Sons of Iraq graduate Iraqi Police training in Hawija

Release No: UNRELEASED May 16, 2008 PRINT | E-MAIL

TIKRIT, Iraq (May 16, 2008)  - More than three hundred former Sons of Iraq members are now Iraqi Policemen after successfully completing eight weeks of training at the Kirkuk Police Academy during a graduation ceremony May 15, in this northeastern province.

The ceremony was attended by Kirkuk City and provincial government officials and Iraqi Security Forces, alongside Coalitionforce leadership.

"The province has shown tremendous progress in the last year. Events like this prove we are taking the necessary steps to show the world this province will stand together to defeat terrorists and establish rule of law," Col. David Paschal, 1st Brigade, 10th Mountain Division told the graduating class.

All the IP graduates are residents of the district of Hawijah located approximately 60 miles southwest of Kirkuk City. This area was once considered ‘the Anbar of the north,’ where the region’s worst violence against civilians, Iraq Security Forces, and Coalition forces were formerly perpetrated by terrorists, with military records reporting 10 to 15 attacks daily against civilians, ISF and CF.

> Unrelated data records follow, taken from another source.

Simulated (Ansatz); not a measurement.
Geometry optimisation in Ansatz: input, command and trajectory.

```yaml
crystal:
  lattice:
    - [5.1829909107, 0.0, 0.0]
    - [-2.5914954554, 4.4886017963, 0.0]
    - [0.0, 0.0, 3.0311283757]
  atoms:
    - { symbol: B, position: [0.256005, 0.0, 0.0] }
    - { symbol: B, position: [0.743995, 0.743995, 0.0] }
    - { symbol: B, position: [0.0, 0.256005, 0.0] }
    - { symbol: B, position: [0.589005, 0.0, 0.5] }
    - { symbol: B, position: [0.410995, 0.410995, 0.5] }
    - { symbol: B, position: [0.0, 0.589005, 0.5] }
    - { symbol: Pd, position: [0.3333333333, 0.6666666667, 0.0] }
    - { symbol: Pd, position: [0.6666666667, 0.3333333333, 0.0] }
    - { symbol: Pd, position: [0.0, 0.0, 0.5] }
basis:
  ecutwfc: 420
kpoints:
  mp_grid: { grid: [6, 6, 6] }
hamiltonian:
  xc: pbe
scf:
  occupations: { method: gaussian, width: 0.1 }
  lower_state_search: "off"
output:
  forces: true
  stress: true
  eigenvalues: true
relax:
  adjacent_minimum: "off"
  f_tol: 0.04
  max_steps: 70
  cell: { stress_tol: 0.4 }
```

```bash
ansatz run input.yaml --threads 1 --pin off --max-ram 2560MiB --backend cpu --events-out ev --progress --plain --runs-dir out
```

"This is a great day," Badri, 22, said. "I am so grateful to the Coalition forces and Lt. Col. Vanek who gave us an opportunity to join our Iraqi Security Forces and serve our country and our people."

Lt. Col. Christopher Vanek is the commander of the 1st Battalion, 87th Infantry Regiment whose area of operation covers the Hawijah District, which has an SOI program with more than 7,500 members.

The new recruits will be returning to fill IP vacancies within the Hawijah District, therefore, filling a critical need for police there. For many, this milestone is the direct result of the security gains in the region, specifically in Hawijah, which has seen over an 80 percent drop in violent attacks against its citizens and their security forces, including the CF, since December’s inception of the SOI program there, according to Paschal.

"I was once a farmer unable to earn enough to feed my family. I had no choices," Ghafli, 29, said. "I will now return home with my head held high with a job and in an IP uniform."

The proud and confident attitude of ‘wearing the IP uniform in public’ is also a sign, to the majority of the ‘Hawijah 400’ who were interviewed, that better days await them.

"I would never have considered becoming an IP a year ago," Badri, 22, said.

"And if we did," Ghafli added. "We would never wear the uniform. It was a mark of death."

As to how the predominantly Sunni-Arab graduating class felt about their multi-ethnic environment at the academy, whose instructors are comprised of Kurdish, Turkman, Christian, and Arab ethnicities.

"We took an oath to serve and protect Iraqis. That is what we are and it is our responsibility to uphold the rule of law - what you are does not matter," Monir, 28, said. "We are all brothers."